Re: Certainty, Experiments & Facts

From: Sarah Marr (sarah.marr@dial.pipex.com)
Date: Sat Sep 28 1996 - 05:39:44 MDT


At 22:11 27/09/96 EDT, Reilly Jones wrote:

>On 9/25/96, Sarah Marr had some comments on my post of 9/24/96. I didn't see
>much worth responding to at the time, following Samuel Johnson's maxim that "It
>is impossible to criticize unresisting imbecility."

Congratulations. I think you've won a prize for the most unpleasant and ad
feminam comment I've ever read on this or the >H list.

Generally, however, I'd say you should be more keen to respond. My
experience of this list is that people always speak out if the disagree with
something, but don't if they simply agree. So I would have interpreted a
lack of responses to my original mail as agreement by the list, not
disagreement (and hence disagreement with you).

>Sarah Marr: <If I'm right, then more than one thing can happen at any given
>instant of time.>
>
>If two utterly contradictory events occur at the exact same time, and at the
>exact same place, then you must explain how there can be such a concept of
>truth...

<big snip>

Where did I, or you, mention contradicatory events? Where did I, or you,
mention the same place? What, in short, are you talking about? There's
nothing to stop two events occuring at the same time. It's not surprising
you can refute a claim by me, if you suddenly assert that I've added two
extra clauses about place and contradiction. But feel free to counter _my_
argument, which has no recourse to those latter two concepts.

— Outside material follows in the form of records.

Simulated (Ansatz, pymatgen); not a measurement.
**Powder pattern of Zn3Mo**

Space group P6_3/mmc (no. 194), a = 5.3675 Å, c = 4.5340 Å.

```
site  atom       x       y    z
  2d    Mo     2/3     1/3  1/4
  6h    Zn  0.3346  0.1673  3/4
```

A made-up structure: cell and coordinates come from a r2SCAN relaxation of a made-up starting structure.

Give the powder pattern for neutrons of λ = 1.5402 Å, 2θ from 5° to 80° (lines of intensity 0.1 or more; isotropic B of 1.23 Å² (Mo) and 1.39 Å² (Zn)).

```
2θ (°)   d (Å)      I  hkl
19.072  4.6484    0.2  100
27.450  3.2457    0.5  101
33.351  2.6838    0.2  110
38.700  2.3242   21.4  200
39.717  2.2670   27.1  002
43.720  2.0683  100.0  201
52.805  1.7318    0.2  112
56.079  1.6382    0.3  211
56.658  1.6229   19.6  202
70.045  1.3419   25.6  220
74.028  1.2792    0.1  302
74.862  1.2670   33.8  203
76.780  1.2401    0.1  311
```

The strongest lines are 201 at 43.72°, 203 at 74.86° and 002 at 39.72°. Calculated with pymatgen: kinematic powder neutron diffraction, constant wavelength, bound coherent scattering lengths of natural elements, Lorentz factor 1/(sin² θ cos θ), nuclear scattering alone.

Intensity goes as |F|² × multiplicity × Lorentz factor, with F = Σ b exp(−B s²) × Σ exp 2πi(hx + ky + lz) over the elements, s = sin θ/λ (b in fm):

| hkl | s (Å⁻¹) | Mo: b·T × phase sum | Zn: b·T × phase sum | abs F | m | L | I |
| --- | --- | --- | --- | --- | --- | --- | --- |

>RJ: <Really, tolerance in practice is simply indifference. To tolerate
>something is to be indifferent to it, meaning it does not threaten your person
>or your way of life (which is nearly inseparable from your person) and holds no
>interest to you.>
>
>SM: <A lot of tolerance involves 'putting up with' something which does
>affect your way of life, and which you are not indifferent to.>
>
>I cannot understand this. If something, really I should say someone, affects
>your life, they either a) help you, or b) hinder you.

Nope. They may help you in some ways, and hinder you in others. Then it's a
balancing act. If you don't believe this, then just come up with a coherent
rebuttable of each of the examples I gave in my last mail, and that'll be fine.

>...they are indifferent to them, which is also a form of
>disapproval or patronization.

Yeah, I always disapprove of things about which I'm indifferent. I mean, what?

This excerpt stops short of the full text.